Tuesday, November 13, 2012

ABC's of Writing - (Q)uit Fixing Your Manuscript

Your story will never be perfect!

There, I said it! But before we just leave it at that, let me explain what I'm talking about here.

For many authors, there is this tendency to want to keep going over and over their manuscripts in an effort to make them better. They tweak and twist the stories. They add scenes, delete other scenes and wordsmith the story to death. The problem is that the constant tweaking simply results in a lack of forward movement with their writing careers.

Now, I know what many of you are saying. "But Scott! You tell us and so do all of the other agents and editors to send a project that is 100% ready to go! We have to constantly check these stories out or you will reject them!"

Unfortunatly, I think many of you are missing the message we are saying here. Yes, you need to have your story solid and ready to go. Yes, we want to see your best writing. But there is a point when you simply are over-working the story too much and the result is a story that isn't close to what you intended in your project.

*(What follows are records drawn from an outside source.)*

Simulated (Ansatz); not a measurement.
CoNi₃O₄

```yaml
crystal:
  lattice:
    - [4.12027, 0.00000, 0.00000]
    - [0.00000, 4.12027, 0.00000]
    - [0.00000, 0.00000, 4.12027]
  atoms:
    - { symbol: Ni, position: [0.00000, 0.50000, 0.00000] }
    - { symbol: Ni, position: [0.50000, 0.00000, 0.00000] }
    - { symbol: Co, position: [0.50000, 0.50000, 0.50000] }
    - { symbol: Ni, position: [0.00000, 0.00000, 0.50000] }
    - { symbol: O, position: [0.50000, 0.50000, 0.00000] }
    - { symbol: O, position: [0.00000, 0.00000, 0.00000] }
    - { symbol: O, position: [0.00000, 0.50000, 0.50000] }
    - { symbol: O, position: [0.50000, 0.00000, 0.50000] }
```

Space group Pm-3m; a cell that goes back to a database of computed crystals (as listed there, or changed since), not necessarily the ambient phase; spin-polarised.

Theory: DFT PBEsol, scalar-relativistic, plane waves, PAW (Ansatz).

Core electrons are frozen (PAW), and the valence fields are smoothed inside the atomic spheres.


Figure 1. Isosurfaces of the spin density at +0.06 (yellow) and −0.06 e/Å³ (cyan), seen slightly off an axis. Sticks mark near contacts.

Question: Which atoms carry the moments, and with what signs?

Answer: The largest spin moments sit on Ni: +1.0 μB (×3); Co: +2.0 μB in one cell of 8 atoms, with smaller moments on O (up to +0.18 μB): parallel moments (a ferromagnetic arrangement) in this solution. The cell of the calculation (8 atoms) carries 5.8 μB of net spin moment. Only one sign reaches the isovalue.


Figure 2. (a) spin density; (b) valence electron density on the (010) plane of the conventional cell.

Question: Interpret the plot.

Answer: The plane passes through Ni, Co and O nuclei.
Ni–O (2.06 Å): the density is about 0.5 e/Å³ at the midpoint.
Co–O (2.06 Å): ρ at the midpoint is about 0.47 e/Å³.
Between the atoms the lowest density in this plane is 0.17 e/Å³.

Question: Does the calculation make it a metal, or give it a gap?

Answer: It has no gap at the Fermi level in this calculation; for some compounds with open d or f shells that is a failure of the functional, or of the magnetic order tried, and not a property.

I do think think, IMHO, that many authors do this because they are mentally not ready to make the jump to "professional writing." I have no problem with not taking the leap when you aren't ready. In fact, I encourage it! But, with that said, I do recommend not taking the time to keep tweaking that current work, but to move on to something new. Heck, you might have 20 stories done before you are ready to become that "professional writer." So what?

My grandfather was an artist and when he was teaching me to draw, the one thing he constantly stressed was to stop "tweaking the picture." There will be a point that you simply do too much too it and then the picture you wanted to create is ruined. The same goes for writing.

So, how do you know it is finished? When you read through the story and your gut tells you it is finished. If all you keep saying is, "but if I did this it could be better" you might be slipping into that dangerous zone of over editing. You have to ask yourself, is the scene or that chapter fine as it is. Yes, you could add something that would make it better, but we have to examine the current words. Is, what you have, solid and strong. If so, leave it. Keep that scene for later. Your editor or agent might want you to add it.

1 comment:

  1. This one really struck home for me. I'm on edit number six in my search for perfection. My OCD is kicking into overdrive in a very unhealthy way.